Thursday, June 09, 2011, 04:00 pm
iTunes in the Cloud allows re-downloading of apps Apple removed from App StoreWith the new iTunes in the Cloud service, users can re-download all applications that were once purchased, including software that is no longer publicly available on the App Store.
As discovered by CDFXapps.com (via Engadget), software that may have been removed from the App Store because of a variety of reasons can be accessed once again with the newly launched iTunes in the Cloud beta. The software can be found in the "Purchased" section of the "Updates" tab in the App Store.
For example, "Tris," a Tetris clone that was removed from the App Store years ago, can once again be downloaded. The only requirement is that a user has ownership of the software connected to their iTunes account.
Another application that emulated a DOS prompt on iOS devices, dubbed "iDOS," can also be once again be accessed, for those who once had the software installed on their device. "iDOS" was removed from the App Store after it was discovered traditional executable files could be loaded into the application and launched in the emulator.
The iTunes in the Cloud beta, the very first feature to be released of Apple's newly announced iCloud, debuted on Monday. The "Purchased" section of the iOS App store offers a thorough list of all software that has been purchased on the authorized Apple ID signed in on the device.

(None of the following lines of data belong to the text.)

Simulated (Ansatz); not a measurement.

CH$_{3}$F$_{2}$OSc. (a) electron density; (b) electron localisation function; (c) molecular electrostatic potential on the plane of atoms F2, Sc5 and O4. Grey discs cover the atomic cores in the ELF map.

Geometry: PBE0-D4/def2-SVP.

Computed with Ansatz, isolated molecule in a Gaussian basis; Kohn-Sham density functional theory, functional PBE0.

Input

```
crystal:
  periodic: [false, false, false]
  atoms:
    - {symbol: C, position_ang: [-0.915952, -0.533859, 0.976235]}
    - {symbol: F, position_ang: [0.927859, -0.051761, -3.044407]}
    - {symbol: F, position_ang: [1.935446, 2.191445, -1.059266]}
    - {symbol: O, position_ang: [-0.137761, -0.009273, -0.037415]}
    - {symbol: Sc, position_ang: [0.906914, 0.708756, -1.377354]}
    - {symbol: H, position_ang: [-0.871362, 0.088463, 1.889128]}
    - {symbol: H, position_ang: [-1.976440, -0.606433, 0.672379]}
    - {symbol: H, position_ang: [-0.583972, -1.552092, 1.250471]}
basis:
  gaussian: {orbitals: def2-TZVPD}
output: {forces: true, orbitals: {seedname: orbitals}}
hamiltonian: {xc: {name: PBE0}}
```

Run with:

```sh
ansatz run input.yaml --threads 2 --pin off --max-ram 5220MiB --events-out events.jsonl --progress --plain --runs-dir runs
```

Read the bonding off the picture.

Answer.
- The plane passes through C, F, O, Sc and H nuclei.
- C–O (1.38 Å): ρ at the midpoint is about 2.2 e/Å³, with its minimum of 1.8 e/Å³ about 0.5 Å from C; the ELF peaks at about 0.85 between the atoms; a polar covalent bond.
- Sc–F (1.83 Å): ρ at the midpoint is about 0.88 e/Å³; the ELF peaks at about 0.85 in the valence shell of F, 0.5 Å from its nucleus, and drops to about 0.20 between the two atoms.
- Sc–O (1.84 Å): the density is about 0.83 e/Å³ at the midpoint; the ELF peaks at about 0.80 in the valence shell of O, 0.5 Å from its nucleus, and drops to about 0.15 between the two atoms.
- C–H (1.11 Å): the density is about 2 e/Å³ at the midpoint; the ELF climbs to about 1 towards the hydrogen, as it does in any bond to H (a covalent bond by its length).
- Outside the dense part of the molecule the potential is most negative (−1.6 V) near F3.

Even if software is removed from the App Store, users are allowed to continue to run the application on their iOS device. But sometimes applications may be deleted without being backed up to a local computer through iTunes.
The fact that software no longer available in the App Store is stored through iTunes in the Cloud suggests that Apple's backup functionality in iCloud will be very thorough. When introducing iCloud on Monday, the company touted its new half-billion-dollar server farm in North Carolina and how it would be the backbone for Apple's new far-reaching service.
Apple Chief Executive Steve Jobs even admitted that the company's previous MobileMe service was not its "finest hour." But he also presented iCloud as a new product that would "just work" as promised, without any thought necessary from users.